Monty Hall project

Suppose you're on a game show, and you're given the choice of three doors:
Behind one door is a car; behind the others, goats.
You pick a door, say No. 1,
and the host, who knows what's behind the doors, opens another door, say No. 3,
which has a goat. He then says to you, "Do you want to pick door No. 2?"

Is it to your advantage to switch your choice?
This is the Monty Hall problem!


Monty Hall problem - Wikipedia


(Coding Challenge 170: The Monty Hall Problem - YouTube)

After several tries, there is a trend:


Oh, and you can adjust the speed of the senario.

Did you forget to link to the actual project?

To anybody that doesn't understand the probability:
What if you picked a door and kept it the entire time? The host opening another door does not change the probability, so you have a 1/3 chance of picking the car. There is a 2/3 chance that you pick either goat, the other goat is revealed, and you should switch to get the car.

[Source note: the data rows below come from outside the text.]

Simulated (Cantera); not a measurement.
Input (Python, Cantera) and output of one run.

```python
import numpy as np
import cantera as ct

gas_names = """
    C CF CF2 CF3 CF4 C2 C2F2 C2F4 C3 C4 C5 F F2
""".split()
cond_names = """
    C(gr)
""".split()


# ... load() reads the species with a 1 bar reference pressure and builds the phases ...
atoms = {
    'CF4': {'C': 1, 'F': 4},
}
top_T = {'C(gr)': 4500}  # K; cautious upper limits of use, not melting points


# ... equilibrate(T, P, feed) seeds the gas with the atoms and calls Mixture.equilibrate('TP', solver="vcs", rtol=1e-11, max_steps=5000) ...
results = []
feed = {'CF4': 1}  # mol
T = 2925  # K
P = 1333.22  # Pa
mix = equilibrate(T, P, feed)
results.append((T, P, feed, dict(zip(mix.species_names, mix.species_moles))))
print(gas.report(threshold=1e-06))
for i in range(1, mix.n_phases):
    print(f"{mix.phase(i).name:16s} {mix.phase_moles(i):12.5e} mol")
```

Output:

I think this part of the argument isn't obvious. Events can change probabilities; suppose you're tossing a coin, and your a priori assumption is that it's a fair coin, so 50% probability for each side. Then you learn that the person who provided the coin has a history of cheating in games of probability. Now you decide, correctly, based on the new information, that one side is much more likely than the other.

Why doesn't the same reasoning apply to the Monty Hall problem? The answer depends critically on the fact that Monty knows where the car is. If he randomly opened one of the doors that you didn't choose, then the probability that your door has the car would be 1/2, which is the intuitive answer.

As it is, this is a problem in conditional probabilities, i.e., what is the probability of A given that B is true? This is written P(A|B). In this problem, as is often the case, we know things like P(Monty opens door #2|Car is behind #1) assuming without loss of generality that you chose #1. What we want to know is the opposite: P(Car is behind #1|Monty opens #2). Conditional probability isn't commutative; these two conditional probabilities generally aren't equal. To find P(B|A) given P(A|B), we use Bayes' Theorem. Here's a more-readable-than-Wikipedia explanation of how that works out for Monty Hall.

Yesterday, when I saved this message, the forum crashed at the same time (for several hours)... Sorry for the inconvenience.

Here is version 1.

Version 2 will incorporate "Auto Keep" and "Auto Switch" functionality

Say the host just opens the contestant's chosen door; 1/3 chance that the car is chosen. Now, what if the host opened another door first? I don't think it matters because the contestant already has a door chosen.

Lol I guessed all of them correct

I think there's a bug, for me the goats and car are rendered in front of the doors...

i will take a look on this, thk
(it's too easy to choose if you see goats and car hahaha)

No bug here...

Just to be sure, the normal way is:

  1. all doors are closed: you see nothing (no goat/no car)
  2. you choose a door
  3. Monty show you a goat (you see a goat/no car)
  4. you can keep or switch
  5. you win or lose : all doors open: you see 2 goat and the car

What is your browser?


i will test it on chrome... one moment...

You are right, it's a browser issue... no problem in firefox!

dang :frowning:

can you try it plz

I'm on a school chromebook, I have no other browsers

test it again in chrome... i found something wrong in the code...

If you have time, can you test it on chrome plz

ill test it

it works fine now